Working from Special Collections’ donor records, I ascertained that this book was donated to the University of Victoria’s Special Collections in 2008 by Dr. Edward B. Harvey and the Honourable Dr. Lorna Marsden (Dean). Dr. Lorna Marsden, “daughter of Grace,” is an eminent Canadian sociologist and former politician who grew up in Sidney, British Columbia, slightly North of the University of Victoria (Sleeman 364). Dr. Marsden attended Victoria College, the predecessor of the University of Victoria, from 1960 to 1961 before completing a Bachelor’s of Arts at the University of Toronto and a Doctoral Degree at Princeton University (Harvey 104). Afterwards, she led an impressive career in both academics and politics, conducting important research in economic sociology—particularly regarding the socio-economic conditions of women’s labour in Canadian History (“Lorna Marsden, C.M., O.Ont.”). Amongst other distinctions and accolades, Dr. Marsden has received the Order of Canada, the Order of Ontario, and five honorary degrees including an Honorary Doctor of Laws from the University of Victoria. She also sat on Pierre Eliot Trudeau’s Liberal Senate and served as the President of both Wilfred Laurier and York University. For more on Dr. Marsden’s numerous accomplishments, see her profile on “The Council of Canadian Academies.”

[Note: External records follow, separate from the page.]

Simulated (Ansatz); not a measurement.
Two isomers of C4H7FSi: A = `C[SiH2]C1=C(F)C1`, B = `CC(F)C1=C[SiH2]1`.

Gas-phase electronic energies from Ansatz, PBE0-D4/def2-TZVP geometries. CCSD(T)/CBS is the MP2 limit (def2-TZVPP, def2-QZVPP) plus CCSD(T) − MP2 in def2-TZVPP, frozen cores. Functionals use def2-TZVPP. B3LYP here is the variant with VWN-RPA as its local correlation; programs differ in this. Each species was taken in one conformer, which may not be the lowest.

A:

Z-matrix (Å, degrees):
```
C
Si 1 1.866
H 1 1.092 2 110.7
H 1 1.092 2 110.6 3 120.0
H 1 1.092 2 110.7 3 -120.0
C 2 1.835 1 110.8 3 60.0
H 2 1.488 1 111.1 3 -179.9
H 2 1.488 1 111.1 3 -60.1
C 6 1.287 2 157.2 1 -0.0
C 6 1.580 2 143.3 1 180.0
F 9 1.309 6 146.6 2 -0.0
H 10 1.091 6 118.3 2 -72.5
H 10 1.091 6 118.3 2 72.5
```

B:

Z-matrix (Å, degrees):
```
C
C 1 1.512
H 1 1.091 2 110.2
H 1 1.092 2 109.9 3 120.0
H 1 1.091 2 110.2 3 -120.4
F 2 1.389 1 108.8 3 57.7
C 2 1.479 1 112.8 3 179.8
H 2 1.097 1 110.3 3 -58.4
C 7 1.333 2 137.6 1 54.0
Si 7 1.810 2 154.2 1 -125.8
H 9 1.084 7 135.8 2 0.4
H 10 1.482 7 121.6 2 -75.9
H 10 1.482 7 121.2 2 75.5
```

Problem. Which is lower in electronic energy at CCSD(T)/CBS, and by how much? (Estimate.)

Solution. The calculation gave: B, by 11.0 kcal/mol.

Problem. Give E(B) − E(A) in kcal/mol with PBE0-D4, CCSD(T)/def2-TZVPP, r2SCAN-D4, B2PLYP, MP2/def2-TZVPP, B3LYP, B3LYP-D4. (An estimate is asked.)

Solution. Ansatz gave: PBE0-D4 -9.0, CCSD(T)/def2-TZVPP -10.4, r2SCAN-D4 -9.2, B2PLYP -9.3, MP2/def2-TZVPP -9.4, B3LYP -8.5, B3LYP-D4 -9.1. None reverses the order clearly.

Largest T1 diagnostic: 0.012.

As the inscription on the front free-endpaper indicates, Dr. Marsden's mother Grace owned The Girl’s Own Paper Supplementary Volume for fifty years before passing it on to her daughter. Grace Bosher (1903 – 1999) was born as Grace Simister in Salford, Lancashire; she immigrated to Canada with her parents, John Francis and Martha (Marsden) Simister, and her six siblings between 1911 and 1912 (“Canadian Census for 1911”; “Census of England and Wales for 1921”; “Simister Interview”).1 In order of birth, the Simister siblings were: Ruth, Norman, Margaret Vera, Martha, Grace, and Annie Augusta (“Census of England and Wales for 1901”, “1911,” “Canadian Census for 1921”). An elder sister, Frances Muriel, died in Salford at the age of fifteen shortly before the family emigrated to Canada (1910) (“Death Records for 1910”). Grace Simister married John Ernest Bosher in 1928 and lived most of her life in Sidney and North Saanich (BC Statistics “RG: 1928”). She died in February 1999 and is buried at the Holy Trinity Anglican Cemetery in North Saanich.

Grace Bosher’s “devoted sister / Pattie” was Martha (Simister) Mitchell (b. 1901) (“Canadian Census for 1911”; “Census of England and Wales for 1921”; “Simister Interview”). Martha likely went by the nickname Pattie because she shared a forename with her mother, Martha (Marsden) Simister. Pattie Simister married Clarence Ewart Bosher in 1929, and according to Dr. Marsden, they “lived in various parts of Victoria and Nanaimo and at one point in Nanaimo” (BC Statistics “RG: 1929”)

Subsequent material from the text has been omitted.